Re: Summarizing the contentious history of re-opened PFWG-ISSUE-348: Consider renaming (now actually 'deprecating' in ARIA 1.1) role="presentation" to avoid avoid author confusion

James Craig, Mon, 27 Jan 2014 14:04:03 -0800:
> Thanks for the feedback Suzanne. Whether or not “none” is the best 
> replacement is irrelevant. The confusion is not around images. It it 
> around the use of role="presentation" on other elements.

I think you are dismissing the link to images too soon. I think the 
problem with role="presentation" *is* linked to img elements. 

Why? Because: role="presentation" has one effect on img elements. And 
another effect on other elements. This is because role=presentation has 
*one* effects on element that take their textual content from an 
*attribute* (like @alt for img and area elements), but another effect 
on elements that take their textual content from their - well - content.

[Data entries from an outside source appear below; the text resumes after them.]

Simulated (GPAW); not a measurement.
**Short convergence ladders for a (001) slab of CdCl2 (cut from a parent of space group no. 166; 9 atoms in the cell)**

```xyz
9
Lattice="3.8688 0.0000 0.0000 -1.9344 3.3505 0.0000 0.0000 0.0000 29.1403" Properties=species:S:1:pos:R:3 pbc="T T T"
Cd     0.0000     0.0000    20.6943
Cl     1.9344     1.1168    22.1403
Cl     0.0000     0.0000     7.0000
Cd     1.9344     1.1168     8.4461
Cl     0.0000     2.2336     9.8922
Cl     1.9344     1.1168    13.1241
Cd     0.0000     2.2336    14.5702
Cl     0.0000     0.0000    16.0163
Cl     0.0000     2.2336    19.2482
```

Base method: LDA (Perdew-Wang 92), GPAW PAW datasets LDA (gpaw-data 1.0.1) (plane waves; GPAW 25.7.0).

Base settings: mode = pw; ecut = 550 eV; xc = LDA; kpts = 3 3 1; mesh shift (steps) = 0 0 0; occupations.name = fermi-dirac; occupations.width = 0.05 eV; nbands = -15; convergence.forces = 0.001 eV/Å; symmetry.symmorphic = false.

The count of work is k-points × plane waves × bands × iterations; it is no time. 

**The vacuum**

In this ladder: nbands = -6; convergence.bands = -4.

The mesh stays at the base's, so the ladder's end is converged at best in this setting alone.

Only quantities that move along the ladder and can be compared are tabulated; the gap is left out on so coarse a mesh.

The problem is that authors are not aware of this distinction. They 
instead look (pun not intended) at the effect of role=presentation on 
img elements, and assume that the effect will be the same on 'normal' 
elements too, even though normal elements do not take their textual 
content from attributes.

Therefore, if a change is due, I think it would be a better solution to 
leave role="presentation" for img elements (and other elements that 
take their textual content from attributes) as is and come up with a 
new value for elements that take their textual content from the child 
content.

Two name proposals. Either: role="div". Or: role="cancel". 

To pick role="div" would be to learn from the role="img", which seems 
to work - authors understand it, and I think chances are that they 
would understand role="div" as well. (The one problem I can sees is 
that it would lead some think of role="span" … since span and div is a 
”couple” - one being inline, the other being block, in CSS terms. Also, 
I don't know, right now: Do AT distinguish a span from a div, role 
wise? If yes, do we need two kind of presentation roles for normal 
elements?) One advantage of role="div" is that it would come quite 
naturally that it isn’t needed - and does not have any effect - on div 
elements.

To pick role="cancel" (or role="cancelled"?) should also be quite easy 
to understand since users/authors that have ever used English language 
software (and who haven’t) ought to understand its meaning. If I were 
to explain the effect of role="presentation" on normal elements, I 
would have said that it cancels their native role.